I'm a little bit confused about how GridSearchCV works with Train Test Split.
As far as I know, when creating models for the dataset I'm using, a paper used roc-auc.
I'm trying to replicate what this paper did, at least as well as I can. From reading a few other posts here, I've gathered that running GridSearchCV on the entire dataset is prone to overfitting, so we should split the data into a training partition and a testing partition. Then, we should run the training partition with GridSearchCV with whatever model and parameters, and then fit it, and then get a score using the test part of the dataset we set aside.
Now where I'm confused is with GridSearchCV, as far as I understand, it gives us scores for each of the folds that the data is split into when doing the search for parameters and using best_score_ we can pull the best of these scores. I don't understand what the scores represent and why you can pass in a scoring parameter to begin with, since the job of GridSearchCV is to always find the best possible parameters anyways? (Perhaps I'm making a poor assumption here but I'm assuming that there is an objective best set of parameters, regardless of scoring method). What I figured was that I would find the best parameters with GridSearchCV and then use the said parameters to create fit a model, and finally use that model and the partition I saved for testing and test it using the roc-auc scoring method.
So in the end, does it matter (if at all) what scoring methods I'm passing into GridSearchCV, as it will always look to give the best set of parameters anyways, which I will use to compute my final score with the testing partition?
This document may help.
Here you see that the scoring parameter allows you to have various metrics, such as roc_auc. See here all Scikit's metrics.
Optimizing over different metrics result in different optimal parameters. Just think about optimizing precision versus recall. Optimizing precision leads to less false positives while optimizing recall leads to less false negatives.
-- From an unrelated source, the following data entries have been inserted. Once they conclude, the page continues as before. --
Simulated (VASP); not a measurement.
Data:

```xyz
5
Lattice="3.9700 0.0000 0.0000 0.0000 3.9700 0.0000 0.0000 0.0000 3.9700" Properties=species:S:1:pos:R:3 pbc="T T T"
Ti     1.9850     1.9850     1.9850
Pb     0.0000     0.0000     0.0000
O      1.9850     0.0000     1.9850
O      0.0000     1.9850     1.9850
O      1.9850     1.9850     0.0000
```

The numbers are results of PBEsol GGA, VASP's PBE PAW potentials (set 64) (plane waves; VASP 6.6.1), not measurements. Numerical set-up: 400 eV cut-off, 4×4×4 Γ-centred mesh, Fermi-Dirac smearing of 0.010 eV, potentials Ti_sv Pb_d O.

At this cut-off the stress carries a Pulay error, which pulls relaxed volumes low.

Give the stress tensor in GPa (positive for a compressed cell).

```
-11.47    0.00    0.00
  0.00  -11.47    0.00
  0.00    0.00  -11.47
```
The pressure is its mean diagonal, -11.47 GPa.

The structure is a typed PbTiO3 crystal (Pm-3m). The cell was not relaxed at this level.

Also, in GridSearchCV, the CV stands for cross validated. Train/test splitting happens inside this function, it's taken care of. You only have to provide the splitter as an argument to GridSearchCV, for example cv=StratifiedKFold(n_splits=5, shuffle=True).
How are we supposed to use the dictionary output from lightgbm.cv to improve our predictions?
Here's an example - we train our cv model using the code below:
cv_mod = lgb.cv(params,
d_train,
500,
nfold = 10,
early_stopping_rounds = 25,
stratified = True)
How can we use the parameters found from the best iteration of the above code to predict an output? In this case, cv_mod has no "predict" method like lightgbm.train, and the dictionary output from lightgbm.cvthrows an error when used in lightgbm.train.predict(..., pred_parameters = cv_mod).
Am I missing an important transformation step?
In general, the purpose of CV is NOT to do hyperparameter optimisation. The purpose is to evaluate performance of model-building procedure.
A basic train/test split is conceptually identical to a 1-fold CV (with a custom size of the split in contrast to the 1/K train size in the k-fold CV). The advantage of doing more splits (i.e. k>1 CV) is to get more information about the estimate of generalisation error. There is more info in a sense of getting the error + stat uncertainty. There is an excellent discussion on CrossValidated (start with the links added to the question, which cover the same question, but formulated in a different way). It covers nested cross validation and is absolutely not straightforward. But if you will wrap your head around the concept in general, this will help you in various non-trivial situations. The idea that you have to take away is: The purpose of CV is to evaluate performance of model-building procedure.
Keeping that idea in mind, how does one approach hyperparameter estimation in general (not only in LightGBM)?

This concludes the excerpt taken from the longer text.